I have the following dataframe called df (dput
below):
string1 string2
1 bDe lDC
2 gj iE
3 Plm DOl
4 QWVe dVtQ
I would like to return the similar character(s) of the columns string1 and string2. If there are multiple similar character, it should return them all. The desired output should look like this:
string1 string2 similar
1 bDe lDC D
2 gj iE <NA>
3 Plm DOl l
4 qWVe dVtq Vq
So I was wondering if anyone knows how to return similar characters of strings in R?
dput
of df:
df <- structure(list(string1 = c("bDe", "gj", "Plm", "QWVe"), string2 = c("lDC",
"iE", "DOl", "dVtQ")), class = "data.frame", row.names = c(NA,
-4L))
CodePudding user response:
One way would be to use str_extract_all()
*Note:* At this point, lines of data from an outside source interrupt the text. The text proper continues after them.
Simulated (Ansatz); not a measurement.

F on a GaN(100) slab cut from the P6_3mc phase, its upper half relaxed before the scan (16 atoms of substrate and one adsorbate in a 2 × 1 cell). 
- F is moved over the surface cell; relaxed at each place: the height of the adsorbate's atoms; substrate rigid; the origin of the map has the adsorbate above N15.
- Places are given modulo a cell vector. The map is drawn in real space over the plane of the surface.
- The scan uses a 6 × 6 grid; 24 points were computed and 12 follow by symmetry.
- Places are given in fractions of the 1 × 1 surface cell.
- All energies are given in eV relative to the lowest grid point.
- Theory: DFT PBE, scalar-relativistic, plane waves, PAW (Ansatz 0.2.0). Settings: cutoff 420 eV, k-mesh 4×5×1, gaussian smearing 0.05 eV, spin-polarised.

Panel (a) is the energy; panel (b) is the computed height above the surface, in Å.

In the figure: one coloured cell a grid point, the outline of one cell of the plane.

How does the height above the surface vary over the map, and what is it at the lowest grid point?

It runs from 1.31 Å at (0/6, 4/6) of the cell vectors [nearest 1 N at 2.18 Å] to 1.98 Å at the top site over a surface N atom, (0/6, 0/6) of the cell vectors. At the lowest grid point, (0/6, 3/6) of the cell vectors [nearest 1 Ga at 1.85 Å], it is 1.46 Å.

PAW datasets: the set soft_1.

and use the second string as a regex pattern:
library(stringr)
library(dplyr)
library(purrr)
df %>%
mutate(similar = map_chr(str_extract_all(string1, sprintf("[%s]", string2)), str_flatten))
string1 string2 similar
1 bDe lDC D
2 gj iE
3 Plm DOl l
4 QWVe dVtQ QV
CodePudding user response:
A second option would be to use strsplit
and intersect
:
library(dplyr, warn=FALSE)
library(purrr)
df |>
mutate(similar = purrr::map2_chr(
strsplit(string1, split = ""),
strsplit(string2, split = ""),
~ paste(intersect(.x, .y), collapse = "")))
#> string1 string2 similar
#> 1 bDe lDC D
#> 2 gj iE
#> 3 Plm DOl l
#> 4 QWVe dVtQ QV